Christian McPhate and Ashlea Sigman provide a thorough and insightful read about the environmental impacts of Texas' water management policies, especially along the Brazos River, a drought-stricken water supply that cuts across the state.
"The state’s water development board says two-thirds of the state is now grappling with severe to moderate drought, and statewide reservoir storage is the lowest it’s been since 1990," explain McPhate and Sigman in describing the larger context for the article's discussion of the state's water policy controversies.
"As the drought drags on, labyrinthine laws that allocate increasingly scarce water supplies in Texas are setting farmers against manufacturers, community against community, and state agency against state agency."
As its case study, the article focuses on the example of the Brazos River.
"Today, there’s simply not enough water flowing in the Brazos River to satisfy all the water rights claimed by cities, farmers and industry" and "the river is in a death grip…"
The article starts with a poetic nod to Goodbye to a River by John Graves, and goes on to discuss such critical policy issues as the state's "prior appropriations system," which prompted a 2012 lawsuit involving Dow Chemical (in November 2012, the plant’s daily water consumption of 155 million gallons a day far exceeded the 143 million gallons of water used daily by the 1.3 million residents of Dallas).

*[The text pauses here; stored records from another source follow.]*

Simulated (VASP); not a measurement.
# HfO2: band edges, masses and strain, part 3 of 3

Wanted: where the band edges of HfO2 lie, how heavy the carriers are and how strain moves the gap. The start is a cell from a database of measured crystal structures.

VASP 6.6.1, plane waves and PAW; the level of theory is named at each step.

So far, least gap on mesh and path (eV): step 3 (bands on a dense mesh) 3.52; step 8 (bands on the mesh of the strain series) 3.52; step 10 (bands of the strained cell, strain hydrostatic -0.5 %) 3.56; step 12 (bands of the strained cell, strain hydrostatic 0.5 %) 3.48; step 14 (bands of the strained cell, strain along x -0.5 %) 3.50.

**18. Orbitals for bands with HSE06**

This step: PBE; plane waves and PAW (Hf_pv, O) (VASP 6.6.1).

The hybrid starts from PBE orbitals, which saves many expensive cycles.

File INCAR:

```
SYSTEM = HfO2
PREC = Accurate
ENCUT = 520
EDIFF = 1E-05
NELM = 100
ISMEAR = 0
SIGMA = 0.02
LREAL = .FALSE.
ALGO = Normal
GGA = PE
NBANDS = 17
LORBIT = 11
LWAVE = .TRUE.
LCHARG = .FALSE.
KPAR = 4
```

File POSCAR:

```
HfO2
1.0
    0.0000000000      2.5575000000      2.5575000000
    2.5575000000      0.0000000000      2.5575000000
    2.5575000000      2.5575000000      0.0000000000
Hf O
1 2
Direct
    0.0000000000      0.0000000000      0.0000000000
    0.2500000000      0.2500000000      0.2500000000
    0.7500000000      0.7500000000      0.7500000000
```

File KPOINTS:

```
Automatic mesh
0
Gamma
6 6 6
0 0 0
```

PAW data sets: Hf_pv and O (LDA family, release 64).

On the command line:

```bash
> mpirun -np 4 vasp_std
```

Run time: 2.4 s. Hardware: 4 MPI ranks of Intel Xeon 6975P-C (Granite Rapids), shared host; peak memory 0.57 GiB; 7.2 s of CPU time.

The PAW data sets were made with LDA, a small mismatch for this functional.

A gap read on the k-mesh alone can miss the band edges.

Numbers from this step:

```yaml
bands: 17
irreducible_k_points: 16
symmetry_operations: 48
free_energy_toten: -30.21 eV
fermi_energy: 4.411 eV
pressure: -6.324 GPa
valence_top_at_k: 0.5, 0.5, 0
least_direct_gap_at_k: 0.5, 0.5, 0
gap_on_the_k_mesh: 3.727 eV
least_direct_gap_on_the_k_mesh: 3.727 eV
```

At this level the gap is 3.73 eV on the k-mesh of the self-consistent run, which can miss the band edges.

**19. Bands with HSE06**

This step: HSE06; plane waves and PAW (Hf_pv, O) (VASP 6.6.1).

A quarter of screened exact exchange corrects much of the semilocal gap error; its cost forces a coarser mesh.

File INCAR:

Following on that expansive coverage, the Dallas News recently published an editorial calling for reform of the "prior appropriations system." According to the editors of the paper, "it makes little sense for Texas to perpetuate an antiquated “prior appropriations system” that guarantees priority downstream water rights to riverside industries based on seniority." The editorial cites research from the Denton Record-Chronicle and graduate journalism students at the University of North Texas to make the case against the same Dow Chemical example examined by McPhate and Sigman.